Lawyers regularly use alternative dispute resolution methods to avoid trial. Mediation may be the most common.
Mediation has its own vocabulary. Lawyers who know it can best manage the process to produce the optimum result.
Specialized Terms for a Unique Procedure
Getting everyone to the table is called convening. Attorneys can manage this themselves, or they can turn to the mediator for help. Sometimes getting everyone to agree to talk about settlement is as challenging as bringing them to settlement.
Once a mediation starts, it typically begins with a joint session with every participant in the same room. In the past, initial joint sessions often included opening statements, but now many mediators and litigators avoid opening statements. The tone is adversarial and starts everything off the wrong way for a process geared for compromise. Today, the initial joint session is more likely to cover preliminary stuff like introductions, meal breaks and where are the toilets.

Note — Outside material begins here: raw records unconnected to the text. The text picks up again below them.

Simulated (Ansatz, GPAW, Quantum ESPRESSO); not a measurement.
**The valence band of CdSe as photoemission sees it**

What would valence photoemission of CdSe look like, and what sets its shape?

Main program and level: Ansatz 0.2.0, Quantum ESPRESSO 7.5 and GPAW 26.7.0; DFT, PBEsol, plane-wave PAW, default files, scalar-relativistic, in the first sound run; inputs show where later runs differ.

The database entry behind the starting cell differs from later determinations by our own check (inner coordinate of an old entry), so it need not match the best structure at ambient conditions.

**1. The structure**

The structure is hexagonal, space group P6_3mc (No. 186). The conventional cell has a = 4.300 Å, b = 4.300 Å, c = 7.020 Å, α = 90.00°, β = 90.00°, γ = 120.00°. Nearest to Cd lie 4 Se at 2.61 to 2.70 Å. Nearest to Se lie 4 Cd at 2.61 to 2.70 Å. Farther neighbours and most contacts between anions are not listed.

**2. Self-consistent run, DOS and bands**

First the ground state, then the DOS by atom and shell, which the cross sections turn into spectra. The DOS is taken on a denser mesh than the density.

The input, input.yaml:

Initial joint sessions also include information about confidentiality. Mediation confidentiality is protected in every jurisdiction. The applicable rules and case law define whether it is a privilege or an evidentiary exclusion. Mediation confidentiality provides that information disclosed solely at mediation cannot be used in any other civil forum, and the mediator cannot be subpoenaed for this information. Confidentiality allows parties to be candid about the weaknesses as well as the strengths of their case. Participants usually sign a confidentiality agreement before any meaningful information is exchanged.
Mediation can continue in joint session, or break up into caucuses. In caucus, only one side or one party’s attendees meet privately with the mediator. This is where the confidential information comes out. Participants may reconvene in joint session for purposes such as collaborative brainstorming, to hash out a legal point or to document their agreement.
To help parties negotiate, the mediator engages with participants in caucus and then acts as a communication conduit, a process sometimes called shuttle diplomacy. The mediator physically moves between rooms, or parties may alternate coming into one mediation room. During shuttle diplomacy, the mediator may reframe the message to filter out anger or irrelevancies.
Getting Very Near the End
As negotiations near resolution, but nobody is willing to make one more step to conclude the deal, the mediator may suggest a mediator’s proposal. Neither party has made this offer; it is the mediator’s idea of what it takes to settle the case. Each party’s private response to the settlement proposal is secret unless everyone agrees. This technique can help preserve an attorney-client relationship. Rather than the attorney suggesting that the reluctant client make further concessions, it’s that darn mediator. If only one side agrees to the proposal, the other side never learns about that agreement; the parties’ last communicated offers still define their positions.
If parties can not agree, the mediator will declare an impasse. If parties have agreed, rather than a final settlement agreement, a mediation often ends with a stipulation of agreement or memorandum of understanding on the major points. Attorneys hammer out the details in the days immediately following the mediation.